Work means survival in the hell of Auschwitz-Birkenau. Ella, a budding seamstress, and the older Rose, a proficient embroiderer, survive because their skills are needed in the Upper Tailoring Studio, where a group of seamstresses make fashionable dresses for the wives of the camp’s brutal ruling forces and the female guards.

Ella and Rose find ways to cling to their humanity—Ella, by eventually taking on a sewing project that could mean certain death if she is discovered; Rose, by sharing fanciful stories of a world beyond the prison wire, bloodthirsty dogs, starvation rations, and inhuman guards who beat prisoners to death on a whim.

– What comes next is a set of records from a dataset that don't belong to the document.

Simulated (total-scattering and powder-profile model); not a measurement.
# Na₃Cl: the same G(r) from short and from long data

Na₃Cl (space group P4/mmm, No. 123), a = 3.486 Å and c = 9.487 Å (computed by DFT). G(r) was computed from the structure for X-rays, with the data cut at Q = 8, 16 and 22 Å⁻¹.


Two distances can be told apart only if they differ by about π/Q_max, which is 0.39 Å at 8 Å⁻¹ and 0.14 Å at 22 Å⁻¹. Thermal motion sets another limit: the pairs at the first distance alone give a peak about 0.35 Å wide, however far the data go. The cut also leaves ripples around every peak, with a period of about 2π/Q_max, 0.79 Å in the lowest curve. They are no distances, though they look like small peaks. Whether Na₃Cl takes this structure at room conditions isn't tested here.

While Rose seems to find hope in the most unexpected places, Ella struggles to believe in future freedom. But as she slowly grasps the meaning of true friendship, the power of story to engender hope, and the importance of sacrificial living, Ella makes choices that set her on a path of integrity, one in which she eschews hatred and violence.

In the author’s notes, Lucy Adlington relates her goal in writing this insightful, gripping book: “My heartfelt aim has been to revisit a time in our past that clearly and categorically happened, but also to lift the stories out of historical specifics in order to show universal experiences. Hate crime, sadly, is not a thing of the past.” (Candlewick Press)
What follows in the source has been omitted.